Active-duty military members arguably have more to lose than anyone else in Tuesday’s election, but voting can be an obstacle course for servicemen and -women overseas. The Dallas Morning News reports that in 2006 only one-third of the absentee ballots requested by U.S. armed forces personnel abroad were counted.
For U.S. troops serving overseas, nothing comes easy. Not even voting.
Military members may not have enough time to complete and mail in their absentee ballots for Tuesday’s election, thanks to slow mail delivery, lack of information sharing among election officials, and procedural errors.
In the 2006 elections, about a third of the close to 1 million absentee ballots requested by uniformed overseas voters were returned and tallied, essentially disenfranchising the remaining 600,000-plus service members, according to the federal Election Assistance Commission.

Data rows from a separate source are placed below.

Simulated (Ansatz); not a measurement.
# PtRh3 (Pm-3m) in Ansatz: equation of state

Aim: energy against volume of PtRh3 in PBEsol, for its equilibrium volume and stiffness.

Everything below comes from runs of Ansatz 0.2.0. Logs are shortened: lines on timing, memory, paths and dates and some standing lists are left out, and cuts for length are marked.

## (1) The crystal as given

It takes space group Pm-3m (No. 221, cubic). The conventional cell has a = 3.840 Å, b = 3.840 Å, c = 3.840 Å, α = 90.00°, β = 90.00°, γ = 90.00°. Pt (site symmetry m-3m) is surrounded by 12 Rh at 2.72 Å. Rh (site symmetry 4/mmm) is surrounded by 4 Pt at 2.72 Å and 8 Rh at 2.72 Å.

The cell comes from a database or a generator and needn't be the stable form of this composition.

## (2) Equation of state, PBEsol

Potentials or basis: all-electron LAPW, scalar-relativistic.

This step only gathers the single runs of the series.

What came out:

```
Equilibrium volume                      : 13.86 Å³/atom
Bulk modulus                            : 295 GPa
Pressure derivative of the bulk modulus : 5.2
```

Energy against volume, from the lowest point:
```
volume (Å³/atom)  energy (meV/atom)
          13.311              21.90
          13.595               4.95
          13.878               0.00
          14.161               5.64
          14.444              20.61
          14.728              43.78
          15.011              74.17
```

Barack Obama and John McCain have called on state election officials to reduce the voting obstacles for preventing military personnel from voting. And Texas Sen. John Cornyn sponsored a bill that passed the Senate this month directing the Department of Defense to make absentee voting easier for service members stationed abroad. Mr. Cornyn has also launched a related Web site.
But problems persist, as illustrated by one Garland native’s struggle to vote in Tuesday’s election.
Air Force Special Agent Robert Douglass Davis, stationed in Europe, moved to a new base in 2007. In April, he tried to change the mailing address on his voter registration using an application on the Texas secretary of state’s Web site.
But Agent Davis still hadn’t received his ballot by early October. He called the Dallas County Elections Department long distance but encountered problems with the county’s pre-recorded directory.
His mother, Susan, called the elections department and was told that her son’s change of address had been received by the department but that his absentee ballot was mailed to his old base.
Because the mail-forwarding service at the base had expired, Agent Davis didn’t receive that ballot. Elections officials said they would send him a ballot at his new base, but that he would have to request a change of address in writing to update the registration on file with the county.
Robert’s father, Doug, was livid about his son’s troubles.
“I think it’s damn pathetic,” said the elder Mr. Davis, who believes the delay will keep his son from voting. “It’s just due to incompetence.”
But a county elections spokeswoman said the problem is that any changes made to the rolls using the secretary of state’s address-change application aren’t automatically transferred to the county rolls.
“It does not update our permanent database,” said Vickey Bynum, early voting mail supervisor for the department. “We manually have to go in and make changes to the permanent file.”
And county Election Administrator Bruce Sherbet said the secretary of state’s new database and the change-of-address forms were added only in 2006. He said similar technology to update county registration information is still several years away.
Mr. Sherbet said Agent Davis’ absentee ballot was remailed to his new base address Oct. 21. He said there is a five-day window after Election Day when ballots from abroad can still be received and counted toward a final vote tally.
As of Thursday, Agent Davis still had not received his ballot.
Ms. Bynum said that if he believes his absentee ballot will not reach the elections department in time, he can download and mail a federal write-in ballot — but he would be able to vote only for president and U.S. senator.
Faced with that possibility, Agent Davis said he’d opt for the write-in ballot.
“It’s better than not being able to vote for anything,” he said, but “It’s kind of like consolation-prize voting.”